"It means a lot," said Hansbrough, who finished fifth in the voting for the award last year. "I was in just in such a great situation with coaches and teammates. I feel like I've improved so much."
He earned 4,653 points in the voting to beat out second-place Michael Beasley of Kansas State (4,402), who was followed by Kevin Love of UCLA (3,021), D.J. Augustin of Texas (2,266) and Stephen Curry of Davidson (1,936).
More than 1,000 national media and college basketball experts cast votes based on players' regular and postseason performances, character and academic performance. Unlike most player of the year awards, votes could be cast as late as the NCAA Tournament's regional round.
Hansbrough led the Atlantic Coast Conference in scoring (22.8) and rebounding (10.3) as the Tar Heels (36-2) were ranked No. 1 for all but six weeks this season and went to the Final Four.

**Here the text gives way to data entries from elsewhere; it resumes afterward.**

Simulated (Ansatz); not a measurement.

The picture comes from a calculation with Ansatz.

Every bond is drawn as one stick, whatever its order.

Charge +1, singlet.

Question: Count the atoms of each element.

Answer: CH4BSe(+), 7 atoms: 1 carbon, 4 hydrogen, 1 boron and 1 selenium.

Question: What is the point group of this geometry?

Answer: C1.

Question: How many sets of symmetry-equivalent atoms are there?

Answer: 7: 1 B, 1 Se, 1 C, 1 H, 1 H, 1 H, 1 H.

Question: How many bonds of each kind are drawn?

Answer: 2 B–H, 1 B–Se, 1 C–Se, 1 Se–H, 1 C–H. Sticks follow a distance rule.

The NCAA title was the one trophy he was denied, which may influence his decision whether to forgo his senior season and enter the NBA draft. He has revealed very little about his plans for next season.
"I haven't decided," Hansbrough said. "I just haven't really had time. It's been so quick after the season. I haven't had time to get everything under control."
Hansbrough said he wasn't setting any hard deadlines, but said he plans to return to school and talk to Tar Heels coach Roy Williams.
"After a week or so we'll see what happens," he said.
Hansbrough joined Phil Ford (1978), Michael Jordan (1984) and Antawn Jamison (1998) as national players of the year from North Carolina.
Hansbrough more than assured he will have his jersey retired in Chapel Hill along with those three and James Worthy.
For a North Carolina men's player to have his jersey retired, he must win at least one of six national player of the year awards: The Associated Press, the U.S. Basketball Writers Association, the National Association of Basketball Coaches, Sporting News, the Naismith Award and the Wooden Award.
Hansbrough has won all six.
"It would be nice to win them all over again next year, but still I have to improve a lot and make some decisions," Hansbrough said.